“How California Is Solving Its Voting Rights Problem”

Spencer Woodman for VICE:

Similar battles over voting rights and election fairness have been taking place around California, where rapidly shifting demographics have threatened to upend traditional centers of power in recent decades. As growing minority populations fight for a place in local government, the drawing of voter districts has become a major battleground, determining who gets to have a say in important aspects of civic life. In the past few weeks alone, California’s voting rights disputes resulted in a federal voting rights suitagainst alleged districting discrimination in Kern County; a redrawing of districts in the coastal town of San Juan Capistrano, following a state voting rights suit; and legal action by Shenkman against an allegedly suppressive school district in the Los Angeles area.

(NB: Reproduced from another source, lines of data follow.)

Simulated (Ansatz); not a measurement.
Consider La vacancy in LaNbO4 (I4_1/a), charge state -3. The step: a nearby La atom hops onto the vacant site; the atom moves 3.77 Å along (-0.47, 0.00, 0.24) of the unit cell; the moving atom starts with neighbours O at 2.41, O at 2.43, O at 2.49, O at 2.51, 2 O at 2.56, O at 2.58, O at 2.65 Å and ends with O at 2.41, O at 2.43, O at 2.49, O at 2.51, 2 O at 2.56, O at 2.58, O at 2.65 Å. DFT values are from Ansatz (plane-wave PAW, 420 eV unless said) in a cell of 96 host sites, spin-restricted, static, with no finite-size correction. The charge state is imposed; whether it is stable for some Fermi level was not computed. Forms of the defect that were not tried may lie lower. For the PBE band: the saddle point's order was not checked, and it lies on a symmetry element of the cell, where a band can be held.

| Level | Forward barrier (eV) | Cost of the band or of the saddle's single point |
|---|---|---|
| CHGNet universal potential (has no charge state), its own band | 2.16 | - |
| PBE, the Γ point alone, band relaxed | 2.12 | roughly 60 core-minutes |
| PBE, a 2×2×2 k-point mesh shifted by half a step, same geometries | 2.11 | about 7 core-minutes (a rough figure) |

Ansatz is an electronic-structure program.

“These things are happening all over the state,” said Richard Hasen, a professor of law and political science at the University of California, Irvine. “Inertia is a powerful force, and people who benefit from the status quo don’t want to change the status quo. Sometimes it takes a lawsuit to force more equitable forms of representation.”

Yet despite these districting tiffs, Hasen said, California actually represents a rare bright spot for many advocates in national elections policy. In recent years, as other states remained intent on erecting new barriers to the ballot box, California did pretty much the opposite, enacting a series of new laws that have put the state at the cutting edge of progressive voting policy.